Intrusion Detection Learning adapted from KDD
The dataset for this project has been supplied via KDD Cup 1999 Data Information and Computer Science, University of California, Irvine. Last modified on October 28, 1999. The raw training data is about 4GB of compressed binary. The TCP dump data contains seven weeks of network traffic. The data was processed into roughly five million connection records. Source: http://kdd.ics.uci.edu/databases/kddcup99/kddcup99.html
Gathered from the KDD Cup Data Set, the features outlined by Stolfo, defined features that help in distinguishing normal connections from bad connection, i.e. attacks. They categorized the features into the following: same host, same service, time-based traffic, host-based traffic, and content features. Same host features examine only connections in the past two seconds. These features have the same destination host as the current connections. Same service features examine connections that have the same service as the current connection in the past two seconds. Both of these together, same host and same service, are defined as time-based traffic. Host-based traffic on the other hand, involves sorting connection records by destination host. Thus, focusing on the same host instead of a specific time window. Finally, content features are added features that help in determining other predictors that may add to certain behaviors in the data.

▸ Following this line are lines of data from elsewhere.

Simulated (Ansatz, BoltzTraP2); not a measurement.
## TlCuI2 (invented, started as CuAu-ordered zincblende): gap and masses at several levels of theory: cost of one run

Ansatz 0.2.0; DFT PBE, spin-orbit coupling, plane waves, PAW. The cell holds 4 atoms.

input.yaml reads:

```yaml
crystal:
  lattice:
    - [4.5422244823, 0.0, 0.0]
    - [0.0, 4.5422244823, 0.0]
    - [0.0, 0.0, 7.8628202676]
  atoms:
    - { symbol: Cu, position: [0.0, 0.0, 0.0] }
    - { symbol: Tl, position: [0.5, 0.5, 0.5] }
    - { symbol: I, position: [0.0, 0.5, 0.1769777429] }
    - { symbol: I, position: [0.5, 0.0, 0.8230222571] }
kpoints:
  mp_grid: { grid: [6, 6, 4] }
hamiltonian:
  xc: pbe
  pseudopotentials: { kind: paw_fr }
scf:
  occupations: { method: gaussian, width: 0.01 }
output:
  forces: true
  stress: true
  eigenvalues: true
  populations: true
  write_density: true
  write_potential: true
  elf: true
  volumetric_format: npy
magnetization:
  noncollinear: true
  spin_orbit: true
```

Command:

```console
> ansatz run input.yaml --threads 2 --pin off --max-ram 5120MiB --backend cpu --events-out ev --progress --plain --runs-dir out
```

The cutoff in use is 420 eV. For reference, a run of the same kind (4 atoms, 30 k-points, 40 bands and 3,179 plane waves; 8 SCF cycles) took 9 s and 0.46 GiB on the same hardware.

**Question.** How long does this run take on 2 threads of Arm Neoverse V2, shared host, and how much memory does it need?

24 of the 41 predictors are featured here that are significant for the models below +flag +src_bytes +logged_in +num_root +num_file_creations +count +srv_count +serror_rate +srv_serror_rate +rerror_rate +srv_rerror_rate +same_srv_rate +diff_srv_rate +srv_diff_host_rate +dst_host_count +dst_host_srv_count +dst_host_same_srv_rate +dst_host_diff_srv_rate +dst_host_same_src_port_rate +dst_host_srv_diff_host_rate +dst_host_serror_rate +dst_host_srv_serror_rate +dst_host_rerror_rate +dst_host_srv_rerror_rate
Due to the fact that our target variable is a class with k > 2 possible values based on the network connections and types of attacks, we are considering the following models: Logistic Regression, LDA, (linear discriminant analysis) and QDA (quadratic discriminant analysis). If the data was less skewed and did not take hours to run, we would have implemented: SVM, Bagging, and Random Forests. We believe that those models would be good options for this data, yet testing led to memory errors and system crashes. An alternative for future work is to over-sample all of the bootstrapping, or to use no random sampling, with the method call of stratified. The use of bagging and random forest would benefit us as we have a large amount of data and a large overhead of computation. As mentioned in previous sections, we need to create a specific sample size for our model testing, thus stratifying our sampling brings many benefits. The benefits of stratifying the sampling is that it allows us to determine the best stratification for our data, yet still ensuring the minimum sample necessary to satisfy our constraints (network connection of good/bad).
The main challenge is the amount of time spent for computation. Our current dataset is a reduced number of rows, roughly 10% from the original dataset of 400K records. If we work with a smaller dataset we could possibly get relatively more accurate predictions, yet we still need to measure skewness. When we find skewness we can then try to balance our data more appropriately. As mentioned above, we determined the predictors that caused a significant level of skewness and removed them from the dataset after creating our new sample. Through the use of doParallel and iterating through the dataset we create a sample of every possible combination of non-numeric features. This proved to aid in our predictions and gain some solid insight into the data.
From the above prediction accuracy results, we are able to distinguish that LDA is the best option out of the three for predicting the access type of a TCP connection. In our first iteration we found that logistic regression would be the best option. Yet, after balancing the data with our new dataset and sample, we found that LDA best predicts the access type. While gaining a good prediction, users can determine whether an incoming connection is good or bad in advance. This would protect people from various DOS(denial of service), R2L(unauthorized access from remote), U2R(unauthorized access to root), and probing attacks.